Imagine a graph with a smooth curve. Now picture drawing a straight line that just touches the curve at one point and follows its direction as closely as possible. This is called the tangent line.

• A tangent line to a curve represents an instantaneous rate of change of the function at that specific point.
• It shows the direction and angle of the curve at that point.

In our exercise, the tangent line touches the curve described by the function \( y = x^3 - 2x \) at the point (-1, 1). To find the tangent line, we first need the derivative of the function, as it gives us the slope of the tangent line.

When we talk about "area under the curve," we mean the total space between the graph of a function and the x-axis over a specific interval.
This area can be thought of as the sum of a series of rectangles of infinitesimally small width under the curve and is calculated using an integral.

• In this exercise, however, we are interested in the area between the curve \( y = x^3 - 2x \) and its tangent line.
• This means we calculate not just under the curve itself, but also include the space under the tangent line, effectively finding the area between them.

The definite integral helps with the calculation by evaluating the net area between these functions over specified boundaries.

The derivative of a function is the mathematical tool that tells us how fast something is changing at any given point.

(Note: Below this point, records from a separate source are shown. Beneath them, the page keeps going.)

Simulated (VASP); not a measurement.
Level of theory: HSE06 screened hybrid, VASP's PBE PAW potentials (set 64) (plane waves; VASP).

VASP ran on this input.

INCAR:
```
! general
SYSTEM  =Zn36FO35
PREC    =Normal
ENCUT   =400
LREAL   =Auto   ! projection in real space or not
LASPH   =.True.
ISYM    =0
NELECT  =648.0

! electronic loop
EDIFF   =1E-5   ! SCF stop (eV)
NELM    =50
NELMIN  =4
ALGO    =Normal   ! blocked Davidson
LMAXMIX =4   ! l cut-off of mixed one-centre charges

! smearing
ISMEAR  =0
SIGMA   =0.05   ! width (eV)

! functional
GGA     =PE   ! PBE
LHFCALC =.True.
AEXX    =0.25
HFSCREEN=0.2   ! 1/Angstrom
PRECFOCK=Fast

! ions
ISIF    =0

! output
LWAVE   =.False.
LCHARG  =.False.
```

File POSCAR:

• It describes the rate of change or the slope of the function's graph at any point on that graph.
• Finding the derivative is crucial for determining the slope of the tangent line to a function's graph.

In the given exercise, the derivative of \( y = x^3 - 2x \) is calculated to be \( y' = 3x^2 - 2 \). Evaluating this derivative at the point of interest, \( x = -1 \), gives the slope of the tangent line. This slope is crucial for constructing the equation of the tangent line, which we need to find the area in question.

The concept of the point of tangency is straightforward but important. It is the exact point where the tangent line touches the curve without cutting across it.

• This point provides us with a specific location on the graph to find our tangent line's slope.
• In this exercise, the point of tangency is (-1, 1).

Using this point, along with the slope from the derivative, allows us to use the point-slope form to write the equation of our tangent line. Establishing this line is essential for accurately finding the area bounded by the curve and the tangent line.